I don’t think the arguments for gay marriage are biblically faithfully, logically persuasive, or good for human flourishing in the long run, but they are almost impossible to overcome with most Americans, especially in younger generations. By and large, people don’t support gay marriage because they’ve done a lot of reading and soul searching, just like people didn’t oppose it on high flying intellectual grounds either. For a long time, homosexuality seemed weird or gross. Now it seems normal. More than that, it fits in perfectly with the dominant themes and narratives shared in our culture. Gay marriage is the logical conclusion to a long argument, which means convincing people it’s a bad idea requires overturning some of our most cherished values and most powerful ideologies.

Think of all the ways gay marriage fits in with our cultural mood and assumptions.

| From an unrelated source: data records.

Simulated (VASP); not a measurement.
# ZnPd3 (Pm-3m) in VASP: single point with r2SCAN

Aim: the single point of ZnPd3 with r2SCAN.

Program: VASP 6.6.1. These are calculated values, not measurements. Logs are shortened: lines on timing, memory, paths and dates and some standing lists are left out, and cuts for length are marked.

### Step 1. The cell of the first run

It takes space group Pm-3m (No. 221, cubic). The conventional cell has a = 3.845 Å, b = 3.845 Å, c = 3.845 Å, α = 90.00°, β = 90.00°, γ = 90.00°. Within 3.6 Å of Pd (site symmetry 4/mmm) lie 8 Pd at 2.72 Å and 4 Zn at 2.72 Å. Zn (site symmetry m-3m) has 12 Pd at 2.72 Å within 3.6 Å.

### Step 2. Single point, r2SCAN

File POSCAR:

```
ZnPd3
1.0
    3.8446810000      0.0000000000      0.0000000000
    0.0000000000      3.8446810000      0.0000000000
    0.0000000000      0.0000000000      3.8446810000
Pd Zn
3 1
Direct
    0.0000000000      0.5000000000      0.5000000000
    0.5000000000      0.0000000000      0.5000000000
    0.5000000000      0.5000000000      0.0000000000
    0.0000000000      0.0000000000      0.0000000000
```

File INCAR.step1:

1. It’s about progress. Linking the pro-gay agenda with civil rights and women’s rights was very intentional, and it was a masterstroke. To be against gay marriage, therefore, is to be against enlightenment and progress. It puts you on the “wrong side of history.” Of course, most people forget that lots of discarded ideas were once hailed as the inevitable march of progress. Just look at Communism or eugenics or phrenology or the Volt. But people aren’t interested in the complexities of history. We only know we don’t want to be like the nincompoops who thought the sun revolved around the earth and that slavery was okay.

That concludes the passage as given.